Few things these days cause me to lose interest in a horror title faster than learning it's a book featuring either zombies or vampires. Both figures have completely oversaturated the market these last few decades while doing little that's actually original or, at the very least, interesting with these well-worn, deader than a doornail, monstrous staples. The rare exception (and there are exceptions, to be sure) is Brian Keene, who has, over the years, conditioned me to go out of my way to read his zombie books (Ob rules!) and now, with With Teeth, his vampire novella.
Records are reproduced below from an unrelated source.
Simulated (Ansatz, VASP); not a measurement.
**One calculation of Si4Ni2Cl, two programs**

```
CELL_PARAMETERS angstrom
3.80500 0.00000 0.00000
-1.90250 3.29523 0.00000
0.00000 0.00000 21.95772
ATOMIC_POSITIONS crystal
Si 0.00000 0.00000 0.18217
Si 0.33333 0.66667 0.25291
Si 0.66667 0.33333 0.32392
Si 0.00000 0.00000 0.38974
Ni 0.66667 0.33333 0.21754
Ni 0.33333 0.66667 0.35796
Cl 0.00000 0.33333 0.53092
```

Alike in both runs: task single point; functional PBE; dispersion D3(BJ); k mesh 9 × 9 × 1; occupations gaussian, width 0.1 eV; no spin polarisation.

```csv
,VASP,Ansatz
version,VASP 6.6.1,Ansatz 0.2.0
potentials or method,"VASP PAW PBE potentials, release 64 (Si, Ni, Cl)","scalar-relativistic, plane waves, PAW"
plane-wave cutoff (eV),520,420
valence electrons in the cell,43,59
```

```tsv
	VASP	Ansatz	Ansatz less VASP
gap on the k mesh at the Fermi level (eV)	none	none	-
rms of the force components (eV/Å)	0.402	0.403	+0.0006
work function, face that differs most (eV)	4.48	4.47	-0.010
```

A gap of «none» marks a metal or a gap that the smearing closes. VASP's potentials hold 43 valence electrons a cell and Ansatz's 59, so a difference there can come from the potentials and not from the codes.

My main reason for being excited about With Teeth lies with Keene's short vampire story, "The Last Supper," a post-apocalyptic look at a lone vampire in the wasteland, which I read back in 2015 in Christopher Golden's Seize the Night: New Tales of Vampiric Terror. It was one of the standout stories in that collection and it's stuck with me well enough over the years and hundred and hundreds and hundreds of books since that I was actually pretty damn eager to see Keene return to the vampire genre with this new release.
As the title indicates, With Teeth has plenty of bite and Keene gives us an unflinching look at vampirism in the heavily shadowed backwoods hollows of West Virginia. Frank, his cousins, and a handful of friends, including the instantly dislikable and deplorable Cecil, are hurting financially. One makes a joke about Breaking Bad, while another thinks about their grandfather's Prohibition-era moonshine operation, reflecting on Appalachia's current meth crisis. The idea takes root and the following day the men are traipsing through Frank's grandfather's old and well-hidden stomping grounds, trying to find the perfect place to set up a meth lab. Of course, they find a helluva lot more than they bargained for...
As Frank tells us in the book's opening, vampires aren't sexy, well-dressed, high-cultured romantics, and that "Vampires do not fucking sparkle." I suppose it's a testament to the lasting endurance of Stephenie Meyer's Twilight saga that more than fifteen years later, every horror author writing about vampires still has to remind us in some way or another that vampires don't sparkle as they seek to get back to the terrifying roots of these undying terrors. Needless to say, Keene's vampires have teeth, and he posits these figures as being far more animalistic and rabid than popular culture posits, something more akin to sharks than human beings. They're predatory and vicious, and hiding in the caves of West Virginia, very, very hungry.
Keene absolutely nails the themes of being trapped, whether it's by vampires or generations of poverty keeping his rugged and destitute, blue collar cast stuck inside an ever-tightening noose of economic decline and unable to provide better lives for their loved ones. In exploring the history of West Virginia and the lives of his characters, Keene shows us the ways in which capitalism and economic anxiety are its own form of vampirism. Frank, his friends, and family work dead ends jobs, making less money with each passing year as the costs of living rise and work hours get slashed, leaving them dependent on welfare and dreams of making it rich as meth dealers. Ah yes, the good, old American Dream...
Keene's got a lot on his mind, and it all gets explored with deft, cutting precision. The main story accounts for roughly 80% of my Kindle copy, with the rest of the space reprinting two of Keene's loosely connected vampire short stories, "The Last Supper" and "Down Under." It was a pleasure to revisit "The Last Supper," although "Down Under" was new to me and lots of fun. Both are definitely worth a read and complement With Teeth perfectly. They also leave a bit of wiggle room in Keene's vampiric timeline in this corner of the labyrinth, which has my blood pumping in the hope for more stories in this vein.